The Liberal Democrats and the Tories called on Downing Street to clarify what appeared to be a new government role for Mr Mandelson two years after he left the Cabinet.
The Hartlepool MP's status was questioned when he gave a speech in Jakarta yesterday denouncing American proposals to topple Saddam Hussein as a "recipe for chaos". According to the Foreign Office's website on Indonesia, Mr Mandelson was making a trip as "Tony Blair's Special Emissary to East Asia".
Although senior government sources denied that he had been given any such role, opposition parties demanded a full explanation from Downing Street. The row follows similar concerns over the status of Lord Levy, Labour's chief fundraiser and Mr Blair's personal envoy in the Middle East.
Mr Mandelson was appointed earlier this year as chairman of the UK-Japan 21st Century Group. Mr Blair wrote in a parliamentary answer that he had appointed his former minister to the post, but Downing Street was later forced to retract the claim. A senior Government source said: "Peter Mandelson was not there in any official or unofficial role. He is not an envoy of the Prime Minister."
But Michael Ancram, the shadow Foreign Secretary, wrote to the Prime Minister to ask what accountability Mr Mandelson would have to Parliament. "The Prime Minister will never learn. Here's a man forced out twice from ministerial positions for his behaviour, now acting as a special emissary in the Far East," he said. "Many will take this as confirmation that only Tony's cronies are eligible for such high-ranking Foreign Office roles."

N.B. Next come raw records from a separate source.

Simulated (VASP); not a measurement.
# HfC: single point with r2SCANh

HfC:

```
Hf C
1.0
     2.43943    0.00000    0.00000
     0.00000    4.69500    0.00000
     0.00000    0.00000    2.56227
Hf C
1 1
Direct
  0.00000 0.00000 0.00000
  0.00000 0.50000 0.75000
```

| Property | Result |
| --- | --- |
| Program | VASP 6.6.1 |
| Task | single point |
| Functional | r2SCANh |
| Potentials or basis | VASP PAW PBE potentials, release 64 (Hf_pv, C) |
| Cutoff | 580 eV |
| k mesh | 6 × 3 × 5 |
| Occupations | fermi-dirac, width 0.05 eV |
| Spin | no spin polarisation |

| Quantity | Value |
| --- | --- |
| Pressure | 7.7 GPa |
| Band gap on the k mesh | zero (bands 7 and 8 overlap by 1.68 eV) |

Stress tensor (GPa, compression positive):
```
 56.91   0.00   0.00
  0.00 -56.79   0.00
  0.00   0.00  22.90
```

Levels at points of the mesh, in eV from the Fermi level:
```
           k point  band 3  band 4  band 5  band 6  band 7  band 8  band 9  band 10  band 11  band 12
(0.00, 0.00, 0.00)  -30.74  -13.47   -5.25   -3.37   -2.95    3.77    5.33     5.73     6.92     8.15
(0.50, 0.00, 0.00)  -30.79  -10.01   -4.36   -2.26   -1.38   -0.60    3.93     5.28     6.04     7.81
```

Norman Baker, the Liberal Democrat MP for Lewes who precipitated Mr Mandelson's second cabinet resignation, called for an inquiry into his UK-Japan role earlier this year. "The Foreign Office website has let the cat out of the bag. If the Prime Minister wants to appoint people to represent him then that is his right, but let's have Peter Mandelson answer questions in the Commons as to exactly what he is doing." It was "unhelpful" to have a parallel arrangement in which Downing Street appointees cut across the work of the Foreign Office, he said.